Calculating Your Strategy

For Each VM, Answer:

RPO: How much data loss is acceptable?
- Minutes → Replication + frequent backups
- Hours → Hourly backups
- Days → Daily backups
RTO: How fast must it recover?
- Minutes → Replication + HA
- Hours → Local PBS restore
- Days → Off-site restore okay
Retention: How far back might you need?
- Days → Short retention
- Months → Longer retention
- Compliance → Years (archive separately)

Example: Different VM Classes

Class A: Critical (database, ERP)
- RPO: 15 minutes
- RTO: 30 minutes
- Retention: 90 days
Strategy: Replication (15 min) + Hourly PBS + Monthly off-site

Class B: Important (web servers, apps)
- RPO: 1 hour
- RTO: 4 hours
- Retention: 30 days
Strategy: Hourly PBS backup

Class C: Development (test VMs)
- RPO: 24 hours
- RTO: Next business day
- Retention: 7 days
Strategy: Daily PBS backup

Class D: Ephemeral (CI runners)
- RPO: N/A (rebuild from config)
- RTO: Minutes (just recreate)
- Retention: None
Strategy: No backup (infrastructure as code)

Testing Your Strategy

Monthly Tests

# 1. Snapshot rollback test
qm snapshot 100 test-snap
# Make a change
qm rollback 100 test-snap
# Verify rollback worked

# 2. Backup restore test
qmrestore pbs-store:backup/vm/100/... 900
qm start 900
# Verify VM works
qm destroy 900

# 3. Replication failover test
# Stop source VM
qm stop 100
# Start replica on other node
# Verify it works
# Fail back to primary

Document Results

Test Date: 2025-01-08
Tested by: Admin

Snapshot rollback: PASS (30 seconds)
PBS restore (100GB VM): PASS (12 minutes)
Replication failover: PASS (2 minutes)

Issues found: None
Next test: 2025-02-08

The Lesson

Replication is not a replacement for PBS. It’s a different layer.

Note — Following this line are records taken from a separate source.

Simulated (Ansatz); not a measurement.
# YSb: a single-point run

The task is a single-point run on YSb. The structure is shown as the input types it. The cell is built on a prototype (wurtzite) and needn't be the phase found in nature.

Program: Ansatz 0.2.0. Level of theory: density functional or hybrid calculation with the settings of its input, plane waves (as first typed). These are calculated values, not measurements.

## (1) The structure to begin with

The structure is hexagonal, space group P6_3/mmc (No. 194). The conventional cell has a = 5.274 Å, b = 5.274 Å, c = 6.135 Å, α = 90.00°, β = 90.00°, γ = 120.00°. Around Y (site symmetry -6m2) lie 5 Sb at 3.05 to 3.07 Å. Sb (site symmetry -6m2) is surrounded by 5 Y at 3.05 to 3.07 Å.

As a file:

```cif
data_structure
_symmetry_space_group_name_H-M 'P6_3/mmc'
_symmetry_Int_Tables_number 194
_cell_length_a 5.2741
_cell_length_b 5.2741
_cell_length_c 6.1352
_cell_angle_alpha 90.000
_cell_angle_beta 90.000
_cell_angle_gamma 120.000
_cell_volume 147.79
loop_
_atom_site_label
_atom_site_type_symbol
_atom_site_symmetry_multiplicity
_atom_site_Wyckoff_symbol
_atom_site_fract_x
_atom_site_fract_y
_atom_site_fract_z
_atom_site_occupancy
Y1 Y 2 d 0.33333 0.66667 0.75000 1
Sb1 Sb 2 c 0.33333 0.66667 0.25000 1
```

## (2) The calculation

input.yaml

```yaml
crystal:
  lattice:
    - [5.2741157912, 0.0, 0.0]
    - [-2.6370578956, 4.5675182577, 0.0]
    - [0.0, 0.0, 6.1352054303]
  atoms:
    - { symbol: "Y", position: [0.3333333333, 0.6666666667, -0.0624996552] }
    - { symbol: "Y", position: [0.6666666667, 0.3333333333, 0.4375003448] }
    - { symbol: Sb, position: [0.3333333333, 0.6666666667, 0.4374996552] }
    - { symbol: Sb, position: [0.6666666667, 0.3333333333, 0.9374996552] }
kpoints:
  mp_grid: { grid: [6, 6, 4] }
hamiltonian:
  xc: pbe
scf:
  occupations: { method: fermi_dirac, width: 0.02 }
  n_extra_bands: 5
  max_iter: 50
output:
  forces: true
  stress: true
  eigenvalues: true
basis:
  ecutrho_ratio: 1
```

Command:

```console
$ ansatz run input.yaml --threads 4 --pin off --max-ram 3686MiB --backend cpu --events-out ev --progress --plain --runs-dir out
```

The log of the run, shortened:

Each protection layer handles different failures:

Snapshots: Undo mistakes (same disk)
Backups: Recover from hardware failure (different storage)
Replication: Fast failover (different node)
Off-site: Survive site disasters (different location)

The failure you’ll have is the one you didn’t plan for. If you only have replication, you’ll face data corruption. If you only have daily backups, you’ll have the failure at 11 PM. If you only have on-site backups, you’ll have the site disaster.

Layer your protection. Test your recovery. Know exactly what each layer protects against and what it doesn’t.